Slashdot Mirror


Extinction Of Human Languages Affects Programming?

Tanmay Kudyadi writes "An article from NewScientist.com reports that half of all human languages will have disappeared by the end of the century, as smaller societies are assimilated into national and global cultures. This may be great news if one is looking at a common standard for communication, but it dosen't help those designing the next generation of programming languages. For example, there's an extremely strong link between Panini's Grammar and computer science (PDF link), and with every language lost, there is a possibility that we may have missed an opportunity at improving the underlying heuristics."

3 of 626 comments (clear)

  1. Re:Hard To Believe by Bendebecker · · Score: 5, Informative

    Nope, the first programmer was Ada Lovelace (and if you debate me about Babbage being the first, look up the terms 'operation' and 'algorithm'). Being the daughter of Lord Byron makes her English though it should be noted that both she, Zuse, Turing, and everyone up till around the time of Fortran porgrammed in langauges different than English (mainly mathematics).

    --
    There's a growing sense that even if The Future comes,
    most of us won't be able to afford it.
    -- Lemmy
  2. Tolkien Would Say "Damn Shame" by Anonymous Coward · · Score: 5, Informative
    J. R. R. Tolkien would have been quite unhappy to discover that obcure languages were going extinct. Near the end of 1943, English newspapers carried a story about a Harvard-developed basic English that some said should be taught to the whole world. In a December 9, 1943 letter to his son Christopher, Tolkien reacted to the news:
    Col. Knox [Collie Knox, a popular journalist] says 1/8 of the world's population speaks 'English,' and that is the biggest language group. If true, damn shame--say I. May the curse of Babel strike all their tongues till they can only say 'baa baa.' It would mean much the same. I think I shall have to refuse to speak anything but Old Mercian.
    Tolkien wasn't always that irritable. The strain of living in wartime England heavily burdened with responsibilities as both a professor and a member of the Home Guard left him very tired. That said, Tolkien was a long-time opponent of cultural and linguistic assimulation of the sort the AAAS speaker was describing. One result of his attitude is the incredible richess of life in his Middle-earth.

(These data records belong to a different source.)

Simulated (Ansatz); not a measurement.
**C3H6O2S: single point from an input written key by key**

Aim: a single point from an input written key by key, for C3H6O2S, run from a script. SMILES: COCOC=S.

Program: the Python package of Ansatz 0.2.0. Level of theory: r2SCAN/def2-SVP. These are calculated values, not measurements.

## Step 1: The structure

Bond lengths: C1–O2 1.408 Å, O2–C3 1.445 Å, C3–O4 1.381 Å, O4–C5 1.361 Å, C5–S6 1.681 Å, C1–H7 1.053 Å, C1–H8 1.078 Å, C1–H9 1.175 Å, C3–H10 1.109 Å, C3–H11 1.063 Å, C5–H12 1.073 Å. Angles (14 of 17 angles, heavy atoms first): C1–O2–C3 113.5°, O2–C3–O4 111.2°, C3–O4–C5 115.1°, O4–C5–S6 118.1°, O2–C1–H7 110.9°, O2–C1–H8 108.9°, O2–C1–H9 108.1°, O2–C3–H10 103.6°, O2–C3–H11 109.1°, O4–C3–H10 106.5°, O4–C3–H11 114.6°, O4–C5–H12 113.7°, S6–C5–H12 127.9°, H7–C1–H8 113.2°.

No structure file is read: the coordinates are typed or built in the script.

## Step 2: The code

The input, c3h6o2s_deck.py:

    Somehow, we need to discover a way not only to document these languages but to keep them alive. Perhaps we can find a parallel in those who learn Tolkien's languages for the sheer joy of it. Somewhere in our large world, there has to be a handful of people who want to speak Middle Chulym.

    --Mike Perry, Inkling Books, Seattle

    Author: Untangling Tolkien: A Chronology and Commentary for The Lord of the Rings

  3. You have got it ass backwards by MonkeyBoyo · · Score: 5, Informative
    it's well known that the grammar for all human languages follows the same basic rules (Chomsky's hypothesis) thus nothing would be lost when old languages die out.
    You have got it backwards. A linguist will describe different languages with the same rule mechanisms. How else can you compare languages? Many different linguists have come up with many different rule systems.

    Chomsky's position is that people have language organs in their brain that define a Universal Grammar (UG) of syntax. It is this UG that explains why no natural language exhibits the full power of a context sensitive grammar. [Chomsky takes this position because he denies that meaning has any effect on syntax.]

    Now the funny thing is that given all the noise made over UG very little if anything is known about it. There is not some large collection of rules. In fact every time someone says something like "this english construction behaves the way it does because of a constraint from UG" somebody goes and finds a language like Malagasy where the constraint does not hold and thus it cannot be a part of UB.